Hanger Steak with a Smoky Paprika Rub
Total Time:18 min
Inactive Prep:5 min
- 2 tablespoons Emeril’s Original Essence or Creole seasoning, recipe follows
- 2 tablespoons hot pimenton (smoked Spanish paprika)
- 1/2 cup extra-virgin olive oil
- 2 pounds hanger steak, membrane trimmed, at room temperature
- Emeril’s ESSENCE Creole Seasoning
- 2 1/2 tablespoons paprika
- 2 tablespoons salt
- 2 tablespoons garlic powder
- 1 tablespoon black pepper
- 1 tablespoon onion powder
- 1 tablespoon cayenne pepper
- 1 tablespoon dried oregano
- 1 tablespoon dried thyme
- Preheat a grill to high.
- In a small bowl mix Essence, paprika and olive oil to make a wet rub. Coat the hanger steak all over with the rub.

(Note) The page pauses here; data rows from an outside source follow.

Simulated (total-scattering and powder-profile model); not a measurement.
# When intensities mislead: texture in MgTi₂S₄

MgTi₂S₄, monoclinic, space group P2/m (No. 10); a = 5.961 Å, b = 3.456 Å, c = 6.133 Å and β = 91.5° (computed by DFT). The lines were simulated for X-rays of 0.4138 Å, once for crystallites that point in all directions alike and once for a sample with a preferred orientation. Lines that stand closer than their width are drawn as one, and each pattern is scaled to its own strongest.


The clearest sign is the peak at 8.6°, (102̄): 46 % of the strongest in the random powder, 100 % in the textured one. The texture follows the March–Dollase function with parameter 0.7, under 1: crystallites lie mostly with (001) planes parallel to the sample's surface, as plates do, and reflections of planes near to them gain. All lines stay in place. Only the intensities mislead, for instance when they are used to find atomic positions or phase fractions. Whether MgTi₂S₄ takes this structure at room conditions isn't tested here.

- Place the steak on the grill and cook for 2 minutes. Rotate the steak 90 degrees (for grill crosshatch marks) and cook for another 2 minutes. Then turn the steak over and repeat, cooking in the same manner for about 4 minutes longer.
- Cook’s Note: To avoid toughness, serve hanger steak rare to medium-rare.
- Let the steak rest for 5 minutes before slicing it against the grain and serving.
- Combine all ingredients thoroughly.